Her fellow National MP Chris Bishop also gave his condolences in Parliament, telling his experience at the mosque in Taita, Lower Hutt on Saturday.
"The gentleman outside said to me, 'Hey, brother'... I've been reflecting on that moment as we now know about the poignancy of those words," he said.
"As we were talking and I was expressing my condolences, the King Cobras turned up in a big van. They bounced out of the van with a big bunch of flowers and handed them over to some representatives from the mosque, and then a gentleman from the King Cobras came out with six big bags of food from Countdown."
Mr Bishop said the man asked, "Do you guys eat beef? We just want to make sure we've got the right meat."
"As I left, they were filming, the King Cobras and the gentleman from the mosque, a Facebook video together about how we all live under one God and how they wanted to help.

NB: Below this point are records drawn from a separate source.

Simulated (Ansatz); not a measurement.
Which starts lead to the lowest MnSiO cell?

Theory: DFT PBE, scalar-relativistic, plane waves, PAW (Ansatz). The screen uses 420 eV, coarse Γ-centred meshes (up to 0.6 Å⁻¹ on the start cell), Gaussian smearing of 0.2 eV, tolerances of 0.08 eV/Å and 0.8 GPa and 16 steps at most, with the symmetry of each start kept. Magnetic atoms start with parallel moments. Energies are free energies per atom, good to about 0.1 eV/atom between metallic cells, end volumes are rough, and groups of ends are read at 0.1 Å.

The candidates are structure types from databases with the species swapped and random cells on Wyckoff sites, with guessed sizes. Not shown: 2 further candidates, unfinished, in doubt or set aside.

"Everything has changed in New Zealand since Friday, but in the same way absolutely nothing has changed. We must continue to ensure New Zealand stands steadfast against terror, stands for tolerance, stands for civility, and stands for a multicultural New Zealand where all are respected."
Mr Bishop gave assurances as National's police spokesperson that gun laws would change.
"Something is wrong when someone can have access to so much lethality and so much power and commit such crimes. As a Parliament, we must ensure that that can never happen again."